Uniformly for x, y in a bounded set of \({\mathbb {R}}_+\), we have

$$\begin{aligned} \lim _{\varepsilon \rightarrow 0} K^\varepsilon _{ij}(x,y)= K_{ij}(x,y) \end{aligned}$$

(C.28)

where the kernel K is the one of Theorem 13 for the exponential model.

Proof

Let us also change the integration variables as \(z=1+Z \varepsilon \), \(w=1+W \varepsilon \). Notice that all the variables are in an \(\varepsilon \)-neighborhood of 1 and thus the contours for Z and W can be fixed independently of \(\varepsilon \); they just need to pass/be in the correct position with respect to the poles.

Therefore we can easily get the following point-wise limits:

$$\begin{aligned} \begin{aligned} \lim _{\varepsilon \rightarrow 0} H(z) z^{-k}&=\left[ \frac{\tfrac{1}{2}+z}{\tfrac{1}{2}-z} \right] ^{N-1} e^{-x Z}=\varPhi (x,Z),\\ \lim _{\varepsilon \rightarrow 0} (1-\sqrt{q} z)^n \varepsilon ^{-n}&= (\tfrac{1}{2}-Z)^n,\\ \lim _{\varepsilon \rightarrow 0} (1-\sqrt{q} /w)^n \varepsilon ^{-n}&= (\tfrac{1}{2}+W)^n \end{aligned} \end{aligned}$$

(C.29)

and

$$\begin{aligned} \begin{aligned}&\lim _{\varepsilon \rightarrow 0} \frac{1-b/z}{1-b z}\frac{1-b w}{1-b/w}\frac{(z-a)(1-w a)(zw-1)}{(z^2-1)(1-w^2)(z-w)}\\&\quad =\frac{(Z+\alpha )(Z+\beta )(W-\alpha )(W-\beta )(Z+W)}{4Z W (Z-W)(W+\beta )(Z-\beta )},\\&\lim _{\varepsilon \rightarrow 0} \frac{1-b/z}{1-b z}\frac{1-b w}{1-b/w}\frac{(z-a)(zw-1)}{(z^2-1)(w-a)(z-w)} \varepsilon \\&\quad =\frac{(Z+\alpha )(Z+\beta )(W-\beta )(Z+W)}{2Z (Z-W)(W+\alpha )(W+\beta )(Z-\beta )},\\&\lim _{\varepsilon \rightarrow 0} \frac{1-b/z}{1-b z}\frac{1-b w}{1-b/w}\frac{zw-1}{(1-a z)(w-a)(z-w)} \varepsilon ^{2}\\&\quad =\frac{-(Z+\beta )(W-\beta )(Z+W)}{(Z-W)(W+\alpha )(W+\beta )(Z-\alpha )(Z-\beta )},\\&\lim _{\varepsilon \rightarrow 0} z^{\ell -k} \frac{z^{-1}-z}{(1-a z)(z-a)} \varepsilon =e^{-Z(x-y)}\frac{2Z}{Z^2-\alpha ^2}. \end{aligned} \end{aligned}$$

(C.30)

By choosing the paths for Z, W so that their distances to any of the poles are bounded away from 0 uniformly for all \(0<\varepsilon \ll 1\), we have that the integrands (appropriately multiplied by some powers of \(\varepsilon \)) are uniformly bounded. Thus we can use dominated convergence to take the \(\varepsilon \rightarrow 0\) limit inside the integration. \(\quad \square \)

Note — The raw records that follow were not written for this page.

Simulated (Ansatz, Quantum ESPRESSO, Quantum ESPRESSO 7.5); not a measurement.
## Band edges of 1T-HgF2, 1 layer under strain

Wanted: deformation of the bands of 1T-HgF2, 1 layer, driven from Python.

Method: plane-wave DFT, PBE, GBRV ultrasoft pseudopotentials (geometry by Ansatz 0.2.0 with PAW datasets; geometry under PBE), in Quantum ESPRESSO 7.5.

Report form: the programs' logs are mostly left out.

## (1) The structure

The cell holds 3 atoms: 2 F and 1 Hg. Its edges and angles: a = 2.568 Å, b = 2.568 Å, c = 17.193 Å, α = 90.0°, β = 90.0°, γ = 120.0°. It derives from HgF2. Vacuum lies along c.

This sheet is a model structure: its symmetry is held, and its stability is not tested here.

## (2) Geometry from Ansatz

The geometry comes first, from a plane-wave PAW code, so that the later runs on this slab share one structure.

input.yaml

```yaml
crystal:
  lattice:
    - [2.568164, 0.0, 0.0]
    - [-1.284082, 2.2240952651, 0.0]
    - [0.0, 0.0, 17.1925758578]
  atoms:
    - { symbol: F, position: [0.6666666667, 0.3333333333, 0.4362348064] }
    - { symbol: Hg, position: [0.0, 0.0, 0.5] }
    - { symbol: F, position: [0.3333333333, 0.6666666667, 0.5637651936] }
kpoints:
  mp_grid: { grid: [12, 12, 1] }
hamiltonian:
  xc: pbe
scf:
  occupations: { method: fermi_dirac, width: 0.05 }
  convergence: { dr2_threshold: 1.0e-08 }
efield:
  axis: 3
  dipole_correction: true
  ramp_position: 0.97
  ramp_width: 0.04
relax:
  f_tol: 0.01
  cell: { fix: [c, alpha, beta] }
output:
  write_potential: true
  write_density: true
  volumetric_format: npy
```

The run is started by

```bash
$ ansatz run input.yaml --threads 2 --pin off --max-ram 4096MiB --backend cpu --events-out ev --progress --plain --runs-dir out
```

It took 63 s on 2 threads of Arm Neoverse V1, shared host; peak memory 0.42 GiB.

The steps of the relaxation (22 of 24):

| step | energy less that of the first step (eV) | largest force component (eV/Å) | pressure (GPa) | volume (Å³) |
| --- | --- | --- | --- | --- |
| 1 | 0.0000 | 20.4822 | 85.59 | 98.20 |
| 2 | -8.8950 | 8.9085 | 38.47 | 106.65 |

It remains for us to find appropriate bounds in order to prove the convergence of the Fredholm Pfaffian to its corresponding limit. We do this next.

Lemma 46

Let \(\beta \in (0,1/2)\), \(\alpha \in (-1/2,1/2)\) with \(\alpha +\beta >0\). Let us set

$$\begin{aligned} \delta =(\beta -\max \{0,-\alpha \})/4,\text { and }\mu =\max \{0,-\alpha \}+2\delta . \end{aligned}$$

(C.31)

Then the following bounds hold uniformly in \(x,y\in {\mathbb {R}}_+\),

$$\begin{aligned} |K^\varepsilon _{11}(x,y) e^{\mu (x+y)}|&\le C e^{-\delta (x+y)}, \quad |K^\varepsilon _{12}(x,y) e^{\mu x} e^{-\mu y}| \le C e^{-\delta (x+y)}, \nonumber \\ |K^\varepsilon _{21}(x,y) e^{-\mu x} e^{\mu y}|&\le C e^{-\delta (x+y)}, \quad |K^\varepsilon _{22}(x,y)e^{-\mu (x+y)}| \le C e^{-\delta (x+y)}. \end{aligned}$$

(C.32)

Proof

The proof is quite simple, since the \(k,\ell \) dependence is only through the term \(w^\ell /z^k\) and the rest of the integrand remains nicely bounded and converges as we saw in Proposition 45.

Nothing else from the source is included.